Mask Preprocessing Methods (Native)
Updated: 01/18/2024
Some class names have been changed in Cubism 5 SDK or later.
See CHANGELOG for more information.
In order to maintain drawing speed on smartphones and other devices, the Live2D Cubism SDK for Native uses the “preprocessing method” in which all mask shapes are drawn in a single mask buffer at the beginning of the model drawing process.
In the general drawing method, the mask shape is drawn each time a Drawable that requires a mask is drawn (see figure).
This method would result in a relatively expensive process of switching render targets, clearing buffers, etc. each time the Drawable needs a mask.
This may cause slow rendering speeds on smartphones and other devices.

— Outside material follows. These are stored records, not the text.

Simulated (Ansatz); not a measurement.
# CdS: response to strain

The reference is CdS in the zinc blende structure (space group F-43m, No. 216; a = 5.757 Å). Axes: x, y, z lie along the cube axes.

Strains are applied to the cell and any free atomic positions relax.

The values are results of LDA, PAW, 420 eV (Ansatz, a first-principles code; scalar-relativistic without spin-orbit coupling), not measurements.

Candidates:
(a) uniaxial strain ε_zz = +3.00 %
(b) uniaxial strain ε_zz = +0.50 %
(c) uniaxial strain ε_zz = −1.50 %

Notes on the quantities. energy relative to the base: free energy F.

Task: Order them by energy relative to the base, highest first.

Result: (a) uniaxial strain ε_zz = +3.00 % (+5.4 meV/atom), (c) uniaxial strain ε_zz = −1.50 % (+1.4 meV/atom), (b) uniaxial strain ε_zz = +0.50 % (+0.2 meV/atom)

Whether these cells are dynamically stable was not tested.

However, simply preparing masks in advance requires multiple mask buffers, which can overwhelm memory.
To solve this problem, the following processing can be performed on a single mask buffer to minimize memory usage while treating it as if multiple mask buffers were used.
Mask Integration
Since all masks are generated in advance, Drawables with the same mask specification can use the same mask image to reduce the number of masks to be generated.
This is done, in the CubismRenderer_OpenGLES2::Initialize function call, by the CubismClippingManager::Initialize function.
template <class T_ClippingContext, class T_OffscreenSurface> void CubismClippingManager<T_ClippingContext, T_OffscreenSurface>::Initialize(CubismModel& model, const csmInt32 maskBufferCount) { _renderTextureCount = maskBufferCount; // Setting of the clear flag for render textures for (csmInt32 i = 0; i < _renderTextureCount; ++i) { _clearedMaskBufferFlags.PushBack(false); } // Register all drawable objects that use clipping masks // Clipping masks should normally be used only for a few pieces for (csmInt32 i = 0; i < model.GetDrawableCount(); i++) { if (model.GetDrawableMaskCounts()[i] <= 0) { // ArtMeshes without clipping masks (often not used) _clippingContextListForDraw.PushBack(NULL); continue; } // Check if it is the same as an already existing ClipContext T_ClippingContext* cc = FindSameClip(model.GetDrawableMasks()[i], model.GetDrawableMaskCounts()[i]); if (cc == NULL) { // Generate if the same mask does not exist. cc = CSM_NEW T_ClippingContext(this, model, model.GetDrawableMasks()[i], model.GetDrawableMaskCounts()[i]); _clippingContextListForMask.PushBack(cc); } cc->AddClippedDrawable(i); _clippingContextListForDraw.PushBack(cc); } }
Use of Multiple Mask Textures
In Cubism SDK for Native R6 beta1 or later, you can optionally use multiple textures for masks.
Therefore, even if a model is set with more masks than the maximum number of masks (36) that existed up to R5, the model will be displayed correctly in the SDK.
However, if two or more mask textures are used, the maximum number of masks generated for each mask texture is 32.
(The maximum number of masks is 36 when only one mask is used. Details are described below.)
If two mask textures are used, the maximum number of masks that can be used is 32 × 2, or 64.
The settings for using multiple textures for masks are as follows.
void CreateRenderer(csmInt32 maskBufferCount = 2);
Separation by Color Information
The mask buffer is an RGBA video array, just like a normal texture buffer, etc.
The normal mask process uses only this A channel to apply the mask, but not the RGB channels.
Therefore, by having separate mask data for R, G, B, and A, one mask buffer can be treated as four mask buffers.
Separation by Dividing
When 4 mask images are not enough, the number of masks can be increased by handling the mask buffer in 2, 4, or 9 divisions.
Combined with the separation by color information, up to 36 (4 x 9) different masks can be held.
Also, to prevent the mask image from being crushed, the mask is drawn on all Drawable rectangles to which the mask is applied.
This requires range generation as well as matrix generation for the mask generation and the use of masks.
When multiple mask textures are used, the division method is the same as when only one mask texture is used.
However, if multiple mask textures are used, the quality of the drawing of the same model will be improved because the allocation of masks to each mask texture will be equally divided as much as possible. (More textures for masks will cost more.)
For example, if a model has 32 masks, normally one mask texture is used to try to draw 32 masks, but if two mask textures are used, the mask allocation is “16 masks per texture.”
Checking rectangles
In the first step of mask generation, for each mask, check the rectangle that fits all the mask application destinations.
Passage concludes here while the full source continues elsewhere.